The Corner

Law & the Courts

Andrew Cuomo Chooses His Jurors

New York Governor Andrew Cuomo speaks at the Jacob K. Javits Convention Center in New York City, May 11, 2021. (Eduardo Munoz/Reuters)

Democrats argued, during Donald Trump’s presidency, that his appointees to the federal bench should be recused from any cases involving investigations of the president, because this would (as Cory Booker and many others put it) involve “the prospect that President Trump could effectively choose a judge in his own case.” Some even raised this as a basis to oppose letting Trump make judicial appointments. As I detailed at the time, this was out of step with how the federal courts have handled cases involving presidents. One reason for that is that the federal courts decide legal questions; they do not sit as jurors. Senators do — but Senators are supposed to be political actors who answer to the voters.

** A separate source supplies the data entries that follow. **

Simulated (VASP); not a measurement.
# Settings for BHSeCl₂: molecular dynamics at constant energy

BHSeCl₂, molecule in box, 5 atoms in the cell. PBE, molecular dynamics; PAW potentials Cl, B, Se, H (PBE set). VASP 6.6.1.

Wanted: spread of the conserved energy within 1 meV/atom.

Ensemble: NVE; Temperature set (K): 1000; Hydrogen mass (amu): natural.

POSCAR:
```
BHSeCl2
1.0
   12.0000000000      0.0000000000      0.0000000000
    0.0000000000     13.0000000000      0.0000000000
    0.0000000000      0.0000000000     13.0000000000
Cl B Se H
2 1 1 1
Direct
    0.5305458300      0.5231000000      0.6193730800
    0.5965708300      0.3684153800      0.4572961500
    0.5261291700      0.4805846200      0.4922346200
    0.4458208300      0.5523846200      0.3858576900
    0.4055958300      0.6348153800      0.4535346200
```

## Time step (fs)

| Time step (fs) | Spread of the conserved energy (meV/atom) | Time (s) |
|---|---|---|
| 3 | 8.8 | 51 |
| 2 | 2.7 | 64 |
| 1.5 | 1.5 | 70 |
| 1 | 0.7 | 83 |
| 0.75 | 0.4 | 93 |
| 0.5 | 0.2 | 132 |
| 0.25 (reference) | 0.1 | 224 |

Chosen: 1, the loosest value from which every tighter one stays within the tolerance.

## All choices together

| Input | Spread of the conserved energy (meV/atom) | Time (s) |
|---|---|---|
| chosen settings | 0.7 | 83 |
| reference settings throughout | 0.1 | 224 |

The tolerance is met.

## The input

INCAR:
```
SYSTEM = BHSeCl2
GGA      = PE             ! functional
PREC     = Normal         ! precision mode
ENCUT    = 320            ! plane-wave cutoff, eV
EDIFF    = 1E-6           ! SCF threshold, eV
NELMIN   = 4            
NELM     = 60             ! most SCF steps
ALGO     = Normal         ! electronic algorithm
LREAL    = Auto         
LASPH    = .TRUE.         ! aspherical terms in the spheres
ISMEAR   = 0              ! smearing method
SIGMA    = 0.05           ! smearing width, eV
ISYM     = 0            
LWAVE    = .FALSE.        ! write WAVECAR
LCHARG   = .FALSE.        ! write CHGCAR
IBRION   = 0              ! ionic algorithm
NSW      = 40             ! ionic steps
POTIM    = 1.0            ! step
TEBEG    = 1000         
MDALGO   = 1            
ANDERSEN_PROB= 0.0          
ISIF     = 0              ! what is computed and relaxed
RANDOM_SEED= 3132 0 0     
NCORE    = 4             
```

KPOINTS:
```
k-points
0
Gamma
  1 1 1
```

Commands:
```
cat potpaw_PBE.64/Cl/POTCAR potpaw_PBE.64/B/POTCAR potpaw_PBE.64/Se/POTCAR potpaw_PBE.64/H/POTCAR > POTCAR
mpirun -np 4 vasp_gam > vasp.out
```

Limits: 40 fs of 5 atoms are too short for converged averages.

Things are different in New York state. Andrew Cuomo has named two appointments to the New York Court of Appeals, the state’s highest court: Nassau County district attorney Madeline Singas and Justice Anthony Cannataro, the administrative judge of the New York City Civil Court. Singas is a former aide to Congresswoman Kathleen Rice. The state senate has until the end of its session on June 10 to confirm them, and has less time than usual because Cuomo blew by the required statutory deadline to make the picks.

It is not merely possible that these appointees could serve as judges on a Cuomo-related case. It is certain that they will serve as jurors, if the state assembly impeaches the governor at the conclusion of its current impeachment investigation. Under Article VI, Section 24 of the New York state constitution, the jury in an impeachment of the governor consists of the 63 members of the state senate plus the judges of the Court of Appeals. The five current judges were all appointed by Cuomo, who has been the governor for a decade. Adding two more would mean that fully ten percent of the jury would have been appointed by the defendant in the case, and two-thirds are needed for conviction. That is one serious home-court advantage.